Mitchell’s Plain has the 13th highest murder rate in South Africa and is number one in the country for drug-related crime, common assault, sexual assault, malicious damage to property and the illegal possession of guns and ammunition.
This is according to national crime statistics released last Thursday. They showed the country had 21 022 murders for the 2018/2019 financial year, 686 more than the previous year – an increase of 3.4%.
In the Western Cape, murders increased 6.6% from 3 729 cases last year to 3 974 this year with the top cause being gang-related.
The statistics track crimes nationwide from the beginning of April last year to the end of March this year.

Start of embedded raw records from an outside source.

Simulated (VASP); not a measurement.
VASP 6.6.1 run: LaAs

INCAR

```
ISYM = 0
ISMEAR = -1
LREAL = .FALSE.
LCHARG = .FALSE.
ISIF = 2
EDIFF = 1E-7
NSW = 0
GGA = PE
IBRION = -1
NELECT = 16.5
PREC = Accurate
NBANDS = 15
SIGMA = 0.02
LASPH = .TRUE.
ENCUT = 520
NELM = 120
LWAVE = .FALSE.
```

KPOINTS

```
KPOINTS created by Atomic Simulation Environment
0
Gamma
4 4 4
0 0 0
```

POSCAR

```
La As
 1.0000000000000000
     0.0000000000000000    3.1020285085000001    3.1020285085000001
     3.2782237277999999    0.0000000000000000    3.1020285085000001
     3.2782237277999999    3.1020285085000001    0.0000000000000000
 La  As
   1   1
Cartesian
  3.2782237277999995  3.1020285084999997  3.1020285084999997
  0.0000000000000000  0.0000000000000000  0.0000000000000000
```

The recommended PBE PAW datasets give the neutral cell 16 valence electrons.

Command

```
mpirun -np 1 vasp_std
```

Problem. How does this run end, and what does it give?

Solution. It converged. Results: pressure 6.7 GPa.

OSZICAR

According to stats for Mitchell’s Plain’s Eastridge police station, common assaults increased 5.5% from 1 574 to 1 661 cases; sexual assaults dropped 24%, from 87 to 66 cases; malicious damage to property cases went up 1.8% from 1 028 to 1 047 cases; contact-related crimes (a category that includes arson and malicious damage to property) increased 1.2% from 1055 to 1068 cases; illegal possession of firearms and ammunition decreased 12% from 275 to 243 cases; and drug-related crime dropped 29.5% from 4 940 to 3 475 cases.
Thestation’smurders climbed 5.7% from 140 to 148 cases.
Lentegeur police station has 32 more murders than it did last year, an increase of 84.2%. There were 38 murders last year and 70 this year.
Attempted murders increased by 85.7% from 56 to 104 cases.
Robbery with aggravating circumstances jumped 14.2%, from 402 cases to 459.
Carjackings went up 10% from 60 to 66 cases.
Drug-related crimes dropped 26.4%, from 2 805 cases to 2 064.
In Strandfontein, murders more than doubled, from 4 to 10 cases. Sexual offences went from 17 to 20 cases. Drug-related crime is down from 349 to 220 cases, a 37% drop. Burglaries at homes dropped 38% from 205 to 128 cases.
Mitchell’s Plain station commander Brigadier Cass Goolam said drugs and gangs were never the area’s biggest challenges.
“The biggest challenge is the community’s attitudes. They have this dream there will be a policeman in front of every house. They expect other people to parent their children, including the police.”
There was a “great denial” in the community about the “scourge of drug abuse”, he said.
“It is always somebody else’s child and not their child.”
While it was announced this week that the army would stay deployed to Cape Flats gang hotspots until March next year, Brigadier Goolam said the real answer to gang violence lay in the community’s hands.
“The supply of manpower to gangs is allowed by parents. The issue of gangsterism should never be tolerated. It should be treated with the contempt it deserves.”
Mitchell’s Plain Community Police Forum chairman Abie Isaacs said partnership policing was key in the fight against crime.
“The community has a pivotal role to play by starting to identify the perpetrator, the drug runners, the shooters and the abusers.”
The departments of Education and Social Development were now on board with a truancy programme to ensure pupils were at school, off the streets and not joining a gang, he said. Other government departments needed to do their bit as well.
“Overcrowded houses, school drop-outs, unemployment and poverty were contributing factors toward crimes,” he said.
Lentegeur CPF chairman Byron de Villiers said being eighth on the country’s list for drug-related crime meant nothing if the problem was constantly ignored.
“SAPS are doing their best, but we still need more involvement from them. We won’t see much change if there is no collective approach from stakeholders,” he said. “The community is wanting change and we can build on that. We can’t do it by ourselves.”
Strandfontein station commander Captain David Malong said that while overall crime in the area had dropped markedly, the spike in murders was “unfortunate”.
“The contact crime increased by seven cases which are gang-related. The sexual offences increased by three cases. Sometimes these cases happen in the homes with victims and perpetrators known to each other.”
He added: “We must strengthen our community structures and be more specific about informing the community about crime, and building a relationship with the public.”